The skillet phyllo flatbread is a savory pie without an oven that’s super quick, very easy, and extremely delicious. By now, you know I love phyllo dough and use it in so many different ways, both for sweet and savory preparations, and today, I wanted to share with you a clever and delightful recipe, a nice flatbread stuffed with a tasty and gooey filling that you can personalize with your favorite ingredients. The skillet phyllo flatbread is made in 10 minutes and is perfect as an appetizer, for a party, buffet, aperitif, as a main course, or a stand-alone dish. It’s super versatile, crispy on the outside and soft on the inside, simply irresistible. Try it once, and you’ll make it a thousand times more!
- Difficulty: Easy
- Cost: Economical
- Preparation time: 10 Minutes
- Portions: 4 People
- Cooking methods: Stovetop
- Cuisine: Italian
- Seasonality: All seasons
Ingredients
- 7 oz smoked scamorza cheese
- 4.4 oz speck
- 0.4 cup milk
- 2 tbsp extra virgin olive oil
- 2 packages phyllo dough
- 2 eggs
Steps
The skillet phyllo flatbread is very simple and quick to make. First, put the milk, extra virgin olive oil, and eggs in a bowl and mix with a fork.
Cut a roll of phyllo dough into strips a little less than three-quarters of an inch wide (I suggest cutting the roll directly for speed) and separate the pieces.
Place the phyllo dough on the bottom of a lightly greased skillet and distribute it evenly, then pour half of the batter you prepared earlier over it.

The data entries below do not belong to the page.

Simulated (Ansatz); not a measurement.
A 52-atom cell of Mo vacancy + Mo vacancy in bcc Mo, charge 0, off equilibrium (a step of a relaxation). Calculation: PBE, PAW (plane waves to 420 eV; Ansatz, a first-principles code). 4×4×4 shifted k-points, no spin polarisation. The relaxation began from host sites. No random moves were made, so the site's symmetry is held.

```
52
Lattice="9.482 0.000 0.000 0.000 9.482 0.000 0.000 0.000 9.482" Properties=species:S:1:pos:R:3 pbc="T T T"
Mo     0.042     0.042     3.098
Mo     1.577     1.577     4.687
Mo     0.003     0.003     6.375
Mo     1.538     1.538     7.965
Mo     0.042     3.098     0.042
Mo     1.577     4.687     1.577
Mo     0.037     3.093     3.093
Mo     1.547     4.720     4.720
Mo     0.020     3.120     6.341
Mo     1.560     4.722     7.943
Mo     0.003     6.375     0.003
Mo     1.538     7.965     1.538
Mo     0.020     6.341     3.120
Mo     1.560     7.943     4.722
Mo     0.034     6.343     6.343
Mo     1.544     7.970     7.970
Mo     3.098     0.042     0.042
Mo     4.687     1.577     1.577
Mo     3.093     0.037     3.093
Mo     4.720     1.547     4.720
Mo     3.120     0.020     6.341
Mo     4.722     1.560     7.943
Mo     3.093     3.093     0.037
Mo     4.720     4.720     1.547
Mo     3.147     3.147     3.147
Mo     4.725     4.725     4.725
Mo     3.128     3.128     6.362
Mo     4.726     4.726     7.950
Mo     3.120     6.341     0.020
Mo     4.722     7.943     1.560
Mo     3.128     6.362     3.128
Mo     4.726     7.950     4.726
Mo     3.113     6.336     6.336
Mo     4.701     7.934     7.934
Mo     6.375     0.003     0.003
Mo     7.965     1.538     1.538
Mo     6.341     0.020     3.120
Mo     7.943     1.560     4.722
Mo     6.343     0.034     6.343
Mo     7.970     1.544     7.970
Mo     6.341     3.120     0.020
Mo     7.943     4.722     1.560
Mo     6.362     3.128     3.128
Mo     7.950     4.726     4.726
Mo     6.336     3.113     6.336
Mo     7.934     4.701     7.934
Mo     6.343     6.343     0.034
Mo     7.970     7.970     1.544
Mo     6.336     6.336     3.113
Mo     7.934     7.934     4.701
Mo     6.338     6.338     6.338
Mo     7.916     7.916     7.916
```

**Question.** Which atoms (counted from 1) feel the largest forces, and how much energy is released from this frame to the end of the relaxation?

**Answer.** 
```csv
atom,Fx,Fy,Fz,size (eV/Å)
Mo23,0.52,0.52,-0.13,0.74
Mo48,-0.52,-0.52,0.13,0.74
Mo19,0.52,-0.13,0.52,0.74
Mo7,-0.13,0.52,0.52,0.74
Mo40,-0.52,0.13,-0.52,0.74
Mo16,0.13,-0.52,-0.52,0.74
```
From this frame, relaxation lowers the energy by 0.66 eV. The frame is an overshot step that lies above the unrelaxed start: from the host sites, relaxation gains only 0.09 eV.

Add the speck and cheese cut into pieces and cover the filling with the second roll of phyllo dough, cut into strips. Pour the remaining batter on top, cover with a lid, and cook the skillet phyllo flatbread for 10-12 minutes over medium-low heat, flip it like an omelet, and continue cooking for another 8-10 minutes until it is golden brown.
Advice:
The skillet phyllo flatbread can be stored at room temperature for a few hours or in the refrigerator for 2-3 days. You can fill it with the ingredients you prefer.